1796 Massachusetts Ave., Cambridge, 857-285-6103, bagelsaurus.com.
We’re kind of obsessed with this breakfast-lunch joint tucked into a South End street corner, a previous Best of Boston winner for its signature “eggwiches.” The frittata-style egg patties are baked but still fluffy, and come on a hard roll topped with fire roasted peppers, goat cheese, artichoke hearts, fried shallots and more. Meanwhile, the “bagelwiches” (sense a theme?) offer fixings like sausage, boursin, ham, and aioli—plus even more whipped eggs—on your choice of locally-made Zeppy’s bagels.
59 E Springfield St., Boston, 617-247-8100, eatblunch.com.
Brassica Kitchen & Cafe
Jamaica Plain’s morning-through-night neighborhood restaurant is packed with punchy flavors from the get-go. You can kick off your day with one of several stellar breakfast sandwiches, from the Low Country—a salty-sweet combo of sausage, egg, crispy cheddar and grape jelly on one of the best brioche rolls around—to the fried chicken and sunny-side egg sandwich with tamari hollandaise and pickled jalapeños on a flaky biscuit. Brassica’s gourmet coffee bar has you covered java-wise, too.
3710 Washington St., Jamaica Plain, 617-477-4519, brassicakitchen.com.
Chef Will Gilson (Puritan & Co.) has planted a trio of spots at the new Cambridge Crossing neighborhood, including the Lexington, a roof deck-equipped restaurant for seasonal New American, and Geppetto, an Italian eatery opening in early October. His first project to open there, though, was the all-day Café Beatrice, a beautiful brass- and stone-filled spot named for Gilson’s young daughter. It’s a showcase for the talents of acclaimed pastry chef Brian Mercury, who pulls together fabulous pastries (such as chestnut-apple linzer tarts) as well as breakfast sandwiches that slide sausage, salmon, pastrami, Swiss cheese and other options onto a bagel or brioche.
100 N First St. (the Lexington at Cambridge Crossing), Cambridge, 617-945-1349, thelexingtoncx.com.
Clover Food Lab
A decade after hitting the Boston streets, Clover has stayed true to its mission of converting meat lovers to veggie lovers. In fact, it’s even managed to lure at least some of us away from Dunk’s with its Impossible breakfast sandwich, for which plant-based, lab-derived Impossible meat is blended in-house with brown sugar and spices to closely replicate a sausage patty. Also super New England-y is Clover’s popover breakfast sandwich, which pops tomatoes, fried leeks, Vermont cheddar, and local-made smokey tempeh into a flaky roll.

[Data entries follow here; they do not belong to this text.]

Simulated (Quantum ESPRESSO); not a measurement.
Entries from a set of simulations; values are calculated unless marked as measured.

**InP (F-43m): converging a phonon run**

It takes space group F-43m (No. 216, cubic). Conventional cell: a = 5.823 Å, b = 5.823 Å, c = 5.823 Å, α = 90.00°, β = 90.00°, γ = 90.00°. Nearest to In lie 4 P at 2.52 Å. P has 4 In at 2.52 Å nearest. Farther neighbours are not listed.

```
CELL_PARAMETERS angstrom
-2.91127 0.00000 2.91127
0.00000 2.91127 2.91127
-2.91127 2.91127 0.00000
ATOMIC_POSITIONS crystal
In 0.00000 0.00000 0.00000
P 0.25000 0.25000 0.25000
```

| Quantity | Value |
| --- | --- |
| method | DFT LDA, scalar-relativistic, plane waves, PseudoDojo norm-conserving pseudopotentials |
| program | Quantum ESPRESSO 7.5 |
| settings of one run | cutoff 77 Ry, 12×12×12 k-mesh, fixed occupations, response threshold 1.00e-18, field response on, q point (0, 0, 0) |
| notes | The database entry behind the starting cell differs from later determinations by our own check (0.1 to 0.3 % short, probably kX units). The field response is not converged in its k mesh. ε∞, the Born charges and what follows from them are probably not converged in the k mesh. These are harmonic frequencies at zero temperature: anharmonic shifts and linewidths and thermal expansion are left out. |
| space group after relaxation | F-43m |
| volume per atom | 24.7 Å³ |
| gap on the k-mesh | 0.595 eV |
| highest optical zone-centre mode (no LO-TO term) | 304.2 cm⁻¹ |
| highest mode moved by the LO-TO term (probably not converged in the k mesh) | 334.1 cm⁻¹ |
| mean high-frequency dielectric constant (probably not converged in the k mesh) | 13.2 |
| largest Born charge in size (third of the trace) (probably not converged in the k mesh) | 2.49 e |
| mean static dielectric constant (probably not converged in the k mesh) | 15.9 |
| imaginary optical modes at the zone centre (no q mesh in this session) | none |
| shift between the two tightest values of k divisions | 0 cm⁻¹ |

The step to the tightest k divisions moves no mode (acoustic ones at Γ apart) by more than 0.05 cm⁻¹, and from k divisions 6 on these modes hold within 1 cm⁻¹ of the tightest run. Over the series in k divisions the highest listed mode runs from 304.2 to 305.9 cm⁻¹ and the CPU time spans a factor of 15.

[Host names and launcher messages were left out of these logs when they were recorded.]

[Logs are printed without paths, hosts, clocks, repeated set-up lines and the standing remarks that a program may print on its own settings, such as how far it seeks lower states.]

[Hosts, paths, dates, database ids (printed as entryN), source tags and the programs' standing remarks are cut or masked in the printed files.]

Multiple locations, cloverfoodlab.com.
Mike & Patty’s
This tiny eatery cures hangovers on the spot with an extensive sandwich selection for a.m. visitors, homemade English muffins, and all-around good vibes. Head to the original Bay Village shop or the new outpost at Somerville’s Bow Market for a classic bacon, egg, and cheese—and then make it “baller” by upgrading the bacon to Ibérico de bellota. Or go crazy with what they term the “breakfast grilled crack,” which has double the bacon, plus an option to add even more (recommended for those who keep their cardiologist on speed-dial).
12 Church St., Boston, 617-423-3447, mikeandpattys.com.
Breakfast sandwich connoisseurs can’t sleep on Pavement’s creations with cafés found all around the Boston area. It all starts with kettle-boiled bagels, rolled from scratch and stone-fired at Pavement’s Brighton kitchen. One surefire hunger-slayer is the Harper, slathered in lemon-dill cream cheese and topped with tomato, cucumber, and sprouts. Another is the Vegan Tequila Sunrise, which features seasoned tempeh, diablo tofu spread, which gets a kick from habanero and jalapeño peppers, pico de gallo, and sprouts.
Multiple locations, pavementcoffeehouse.com.
Pepita Coffee Co. at Lamplighter Brewing Co.
Even before the draft lines start flowing at Lamplighter’s taproom, the hot (or iced) coffee drinks are being already poured at Pepita, the craft brewer’s on-site cafe. They go well with awesome breakfast sandwiches, including a croissant with fried egg, banana peppers, cheddar, and “special sauce,” as well as a pressed sammie of ham and egg custard, caramelized onions, yet more cheddar, and beer mustard (natch). Want a sweet accompaniment to your savory sandwich? Take note: Now that his Cambridge restaurant Bondir has closed, acclaimed chef Jason Bond is turning out pastries for Pepita on weekends.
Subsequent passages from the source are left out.